That can only happen when they know talks will move to phase two. Any discussion before then would be premature, he claims.

  • Hammond confirms cabinet has not had a specific discussion about the final Brexit outcome it wants, the so-called “end state”.

Q: Did the draft UK-EU deal mean the government would have been committed to regulatory alignment for the whole of the UK in the event of there being no Brexit deal? Is this what the Irish prime minister Leo Varadkar meant yesterday when he spoke about the three options in the paper.

Hammond says the UK and the Irish government are both committed to keeping an open border, and to respecting the Good Friday agreement.

He says in phase two of the negotiations, the Irish government will be a strong supporter of the UK having a deep and special relationship with the EU.

There are also plans for new customs procedures.

Hammond says the regulatory alignment proposals were intended to cover a situation where there was no deal.

Q: Do you support the OBR review the impact of the Brexit deal, compared to staying in the EU or there being no deal?

Hammond says he does not think it as binary as that.

He says the OBR’s statutory mandate is to produce two forecasts a year. These would take into account any deal.

As for whether it could do a specific Brexit deal analysis, he says he would have to talk to it about whether it had the resources to do that.

Hammond says spring statement will take place on Tuesday 13 March

Philip Hammond says his spring statement will take place on Tuesday 13 March.

Now that Hammond has switched the date of the budget to the autumn, the “spring statement” is the equivalent of the old autumn statement.

But it won’t be a major fiscal event, he says.

He says he will use it to respond to the latest OBR forecasts.

And he will use it to set out some long-term thinking, ahead of the autumn budget, he says.

Philip Hammond's evidence to the Treasury committee

Philip Hammond, the chancellor, is now giving evidence to the Commons Treasury committee. The hearing is about the budget, but Nicky Morgan, the committee chair, has just said the committee will be asking about “topical events” too.

I will be covering it reasonably closely, while also keeping on eye other stories.

In the Commons MPs have started the EU withdrawal bill debate. They are spending four hours debating Northern Ireland issues, and then they will spend four hours debating whether parliament should get a vote on the “Brexit bill”.

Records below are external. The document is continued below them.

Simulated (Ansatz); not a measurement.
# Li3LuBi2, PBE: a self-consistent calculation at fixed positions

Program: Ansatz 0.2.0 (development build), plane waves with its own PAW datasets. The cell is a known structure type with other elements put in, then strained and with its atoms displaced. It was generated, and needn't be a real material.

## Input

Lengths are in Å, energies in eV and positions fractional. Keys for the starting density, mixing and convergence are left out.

The lead amendment in the first section is this one, tabled by the independent MP from Northern Ireland, Sylvia Hermon. It is new clause NC70, and it would require ministers to abide by the principles of the Good Friday agreement when implementing the EU withdrawal bill.

Anna Soubry, the Tory pro-European, has just told MPs that she will vote for the amendment if there is a division.

These are from the BBC Brussels correspondent Adam Fleming.

As usual the questions from Ian Blackford, the SNP leader at Westminster, got overlooked earlier because I was writing the snap verdict. So here they are.

Blackford said the Conservative/DUP gave the Northern Irish unionists a veto of Brexit. He said:

Is this a prime minister who is in office, but not in power?

May said she wanted a deal for the whole of the UK. She said:

What we are doing is working for a deal that will work for the whole UK. There are particularly circumstances for NI ... but as we look ahead and during the negotiations we are consulting and talking with all parts of the UK and we want to ensure that we get the right deal for the UK.

Blackford said the government should keep the UK in the single market and the customs union.

The clock is ticking and we need a deal that keeps us in the single market and the customs union. To do otherwise will devastate our economy and cost jobs ... Anything less will be a failure of leadership.

But May said that the government was leaving the EU, and that “that means we will be leaving the single market and the customs union”.

I’ve taken the quotes from PoliticsHome.

Foster says there is 'still work to be done' on revised Brexit deal

Arlene Foster, the DUP leader, said there was “still work to be done in London” after her short telephone call to the prime minister this morning over the Brexit-Irish border issue.

Following her conversation with Theresa May, the DUP said Foster was ready to fly to London to examine the finer points of any agreement that is hammered out given that the party claimed they were kept in the dark over this week’s earlier proposal, which they rejected. The DUP said Foster would travel over if there is a credible deal on the table.

But Sinn Fein warned today that Ireland must not be ‘collateral damage’ in any attempt to keep the Tory/DUP pact at Westminster alive. Sinn Fein MP for Foyle Elisha McCallion said:

The solution to Britain’s Brexit crisis in Ireland is clear. The north of Ireland should have designated special status within the EU ensuring that we remain within the customs union and the single market ... This is a common sense, practical, and achievable proposal and does not change the constitutional position of the north.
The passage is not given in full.